I understand now, after reading Boiling Point, the second collection of Bruce Jones's Incredible Hulk run, how he earned himself the distain of comic book readers... Boiling Point's present action is a few hours. Four issues for--at best--five hours of story. It's "decompressed" beyond the acceptable limit. I read it in fifteen or twenty minutes--which is about right, these days, for four comic books--and it was a great read. Jones’s pacing isn’t off. For example, he does take the time to insure the reader gets the absurdity of the Hulk being a hostage. He also doesn’t follow the prescribed hostage story plot either. In fact, Jones deviates from it to a considerable degree, not so much in his juxtaposition of the hostage taker, the hostage negotiator, and Bruce Banner--but in these characters awareness of their odd relationship to one another.

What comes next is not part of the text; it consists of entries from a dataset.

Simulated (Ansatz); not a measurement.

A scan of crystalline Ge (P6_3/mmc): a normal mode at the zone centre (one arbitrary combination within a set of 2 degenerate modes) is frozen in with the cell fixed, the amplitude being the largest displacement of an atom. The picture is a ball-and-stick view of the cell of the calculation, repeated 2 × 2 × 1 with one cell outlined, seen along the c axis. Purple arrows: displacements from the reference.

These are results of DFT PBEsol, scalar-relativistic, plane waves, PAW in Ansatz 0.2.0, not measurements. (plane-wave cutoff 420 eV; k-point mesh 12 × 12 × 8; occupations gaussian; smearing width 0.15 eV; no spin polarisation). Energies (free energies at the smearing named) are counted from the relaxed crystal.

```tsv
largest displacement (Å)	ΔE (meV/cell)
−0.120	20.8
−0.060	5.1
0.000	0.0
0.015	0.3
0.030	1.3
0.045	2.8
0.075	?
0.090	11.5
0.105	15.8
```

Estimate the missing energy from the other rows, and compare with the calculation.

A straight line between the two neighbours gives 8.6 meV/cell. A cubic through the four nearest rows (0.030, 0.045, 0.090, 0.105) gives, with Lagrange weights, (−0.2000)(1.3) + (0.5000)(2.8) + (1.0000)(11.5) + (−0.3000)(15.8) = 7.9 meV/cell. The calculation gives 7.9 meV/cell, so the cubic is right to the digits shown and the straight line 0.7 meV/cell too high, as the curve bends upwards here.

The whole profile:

Jones then switches gears and turns the last issue and a half into a high tension climax (he skips the denouement, something the ongoing comic book allows). It’s Bruce Banner being driven to his death, with the Hulk removed from the equation. Removing the Hulk isn’t what makes these scenes so good, it’s Jones’s relationship between Banner and the villain. These scenes are mostly dialogue analyzing poetry. During these scenes, actually, is when I realized the excellence of Boiling Point. Jones takes a comic book about a big green giant and instead makes me hang on every word of a poetry dissection. His pacing of the dialogue is masterful. When I got to the kicker, I was so impressed, I read it a couple times more, just to let it further affect me. Great stuff. Masterfully written stuff.
Also amusing--and there’s very little humor in Boiling Point--are Jones’s Die Hard homages. I shrugged at the first one, but when I got to the second, I had to check and make sure, and, yes, Jones does do two good references to the first Die Hard film. They don’t stick out and one has to be familiar with the film, but unobtrusive homage is the way to go.